The "Tell me how to make my game with no money and when the idea is so secret I can't tell you because you'll steal it" type questions.
If you keep answering these things, people are going to keep punking you with them.
The "Tell me how to make my game with no money and when the idea is so secret I can't tell you because you'll steal it" type questions.
If you keep answering these things, people are going to keep punking you with them.
There is a point at which such conversations become fairly clearly an unproductive waste of time, but I don't think this instance is there yet. Nor do I think they are unproductive in general. Perhaps a bit naive, sure, but I still think it's fine to assume good faith on the part of the asker and deal with the fact that that assumption was unwarranted when it actually happens.
-- Tom Sloper -- sloperama.com
As someone with experience in both options, I can safely say this:
The very way your question is formulated indicates you've only just started thinking about this. Don't get me wrong, this may have been in the back of your head for the past few years, but it wasn't in the front of your head all the time for long enough.
The question is simply too broad without a shadow of a business plan in mind.

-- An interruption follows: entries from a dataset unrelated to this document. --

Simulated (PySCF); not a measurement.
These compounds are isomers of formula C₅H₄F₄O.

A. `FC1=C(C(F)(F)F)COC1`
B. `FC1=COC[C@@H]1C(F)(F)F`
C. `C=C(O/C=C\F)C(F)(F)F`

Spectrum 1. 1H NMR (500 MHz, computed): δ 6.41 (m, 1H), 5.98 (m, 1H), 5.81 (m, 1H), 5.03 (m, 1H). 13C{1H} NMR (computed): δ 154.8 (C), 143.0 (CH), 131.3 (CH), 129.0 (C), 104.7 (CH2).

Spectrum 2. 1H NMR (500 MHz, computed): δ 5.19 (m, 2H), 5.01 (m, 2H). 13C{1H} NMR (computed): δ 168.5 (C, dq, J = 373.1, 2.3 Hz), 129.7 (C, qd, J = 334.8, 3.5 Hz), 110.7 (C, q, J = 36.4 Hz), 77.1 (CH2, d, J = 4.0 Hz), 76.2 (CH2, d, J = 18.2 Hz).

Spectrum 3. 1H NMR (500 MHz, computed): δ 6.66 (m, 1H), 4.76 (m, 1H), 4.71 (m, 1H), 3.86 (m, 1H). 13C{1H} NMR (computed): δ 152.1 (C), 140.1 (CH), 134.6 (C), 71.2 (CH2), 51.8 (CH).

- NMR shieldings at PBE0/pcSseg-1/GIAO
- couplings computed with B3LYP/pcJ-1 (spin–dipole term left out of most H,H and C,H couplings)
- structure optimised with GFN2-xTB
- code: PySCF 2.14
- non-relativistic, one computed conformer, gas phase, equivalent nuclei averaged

If you truly intended on proceeding with B, you'd not be asking a question here to gauge people's motivations and interest, you'd be much more determined on the 'HOW' than on the 'what's best'.
As a result, and without more information (none is required really), A is definitely what you should be doing: pays the rent, teaches you stuff, while you can start thinking about how you'll make your own thing, if you're even still interested in doing so after a while.